5.  When you do the regression make sure "constant is zero" box  has not been checked.

6.  If the spreadsheet has numbers instead of letters for the column labels, go to tools/options/ general and disable the "R1C1 reference style."

Here are some pointers if you need help in preparing the regression equation:

The best thing is to open the sample file I posted at:   http://crab.rutgers.edu/~goertzel/propertycrime.xls
and use it as a model.

Put the cursor on cell C3 where you see the number 563.3
Then look in the box just above, to the right of the =, which shows what is really in the box.  You will see the formula:

=-13.3815* A3 + 26977.99

A formula has to begin with an = sign, which tells Excel it is a formula.

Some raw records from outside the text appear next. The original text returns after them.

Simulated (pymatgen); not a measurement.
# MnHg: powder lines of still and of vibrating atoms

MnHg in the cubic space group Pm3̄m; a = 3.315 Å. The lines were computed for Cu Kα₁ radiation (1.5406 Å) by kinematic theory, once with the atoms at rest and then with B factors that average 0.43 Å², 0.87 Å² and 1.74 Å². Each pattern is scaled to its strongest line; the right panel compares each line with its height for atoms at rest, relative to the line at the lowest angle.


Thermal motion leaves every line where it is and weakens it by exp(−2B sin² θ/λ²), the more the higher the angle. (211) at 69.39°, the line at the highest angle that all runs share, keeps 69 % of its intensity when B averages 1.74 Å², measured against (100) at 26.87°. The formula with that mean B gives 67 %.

In this example the "*" means "multiply" and the "+" means add,

  -13.3815 is the regression coefficient, which you find in cell B57

                          A3 is the address of the cell where the first date is, in this example 1973

                           26977.99 is the Intercept, also found under the word "Coefficients" in cell B56

    If you did the computations correctly, the regression line will fit the observed points.  Your finished excel file will look like the one in http://crab.rutgers.edu/~goertzel/propertycrime.xls

The next step is to copy the graph into a Word File.  First give the World File a title.  Then paste in the file.  Below the file write a short paragraph describing the trends.  Cite a few values of your dependent variable, including the first value and the projected value for 2010.  A sample of the finished Word File is here

The final step is to upload both the Excel file and the Word file to EXCEL as file attachments.